IV. I also noticed, in the same issue of LQ, an essay by John Crowley:
Once last fall, world stock markets lost a trillion dollars in value in a single day, or maybe it was a week, and I found the evident impossibility of this somehow at once appalling and exhilarating. I wondered why—why it was exhilarating, that is. Was it the suggestion, the proof even, that this supposed value had not been actual at all, had been nothing, a projection, a magic trick? Why would that be exhilarating? Some of my own money was vanishing (as my wife reminded me, asking why I was laughing), and to most humans, the sense of a vast and necessary structure dissolving into thin air like Prospero’s cloud-capp’d towers might be gloom-inducing in the extreme.

Along about the same time, the Large Hadron Collider in Switzerland was being set up for its first test run, and there was speculation that the machine could so focus the random possibilities of particle collision as to swallow up the planet and all of us with it. A mini black hole might be created, doomsayers warned, a spot of “true vacuum” that could actually draw in the entire universe at the speed of light—all matter and energy and all time and space—and leave nothing at all behind. Nothing at all.

This possibility, like the vanishing trillions of cash value, was exhilarating too, only awe-inspiring rather than appalling—godlike laughter as against demonic glee.


V. And...Columbia folk: I'm reading tomorrow...where is "Mathematics Hall"?

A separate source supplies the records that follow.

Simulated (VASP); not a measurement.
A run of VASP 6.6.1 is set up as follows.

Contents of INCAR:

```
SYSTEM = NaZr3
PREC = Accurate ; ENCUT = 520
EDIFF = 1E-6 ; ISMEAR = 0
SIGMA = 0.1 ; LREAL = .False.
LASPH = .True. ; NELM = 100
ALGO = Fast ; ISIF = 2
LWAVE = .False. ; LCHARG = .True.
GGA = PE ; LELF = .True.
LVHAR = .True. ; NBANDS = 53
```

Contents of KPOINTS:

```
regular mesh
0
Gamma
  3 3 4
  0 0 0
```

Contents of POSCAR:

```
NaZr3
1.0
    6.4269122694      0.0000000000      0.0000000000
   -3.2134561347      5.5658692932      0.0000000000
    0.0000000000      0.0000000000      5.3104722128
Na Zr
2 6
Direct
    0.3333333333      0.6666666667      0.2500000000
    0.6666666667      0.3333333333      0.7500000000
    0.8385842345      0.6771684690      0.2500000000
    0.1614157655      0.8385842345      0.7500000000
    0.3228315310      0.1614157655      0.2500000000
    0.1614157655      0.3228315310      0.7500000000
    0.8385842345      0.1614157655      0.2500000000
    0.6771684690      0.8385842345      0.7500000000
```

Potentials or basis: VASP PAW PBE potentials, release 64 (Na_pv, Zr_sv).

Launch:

Getting Personal with Ed Park

Wednesday, September 30, 8PM

203 Mathematics Hall

Columbia Professor and acclaimed novelist and critic Ed Park will give a reading from his novel Personal Days, followed by an open Q&A. Personal Days, one of the Time’s top ten fiction books of 2008, was a finalist for the PEN Hemingway Award and the John Sargent Sr. First Novel Prize. Park is a founding editor of The Believer magazine, former editor of the Voice Literary Supplement and a contributor to the New York Times and LA Times, among many other publications.

The Columbia Review and 114 Rue de Fleurus, the writers’ house of Columbia University, are co-sponsoring the event. Attendance is open and no RSVP is required.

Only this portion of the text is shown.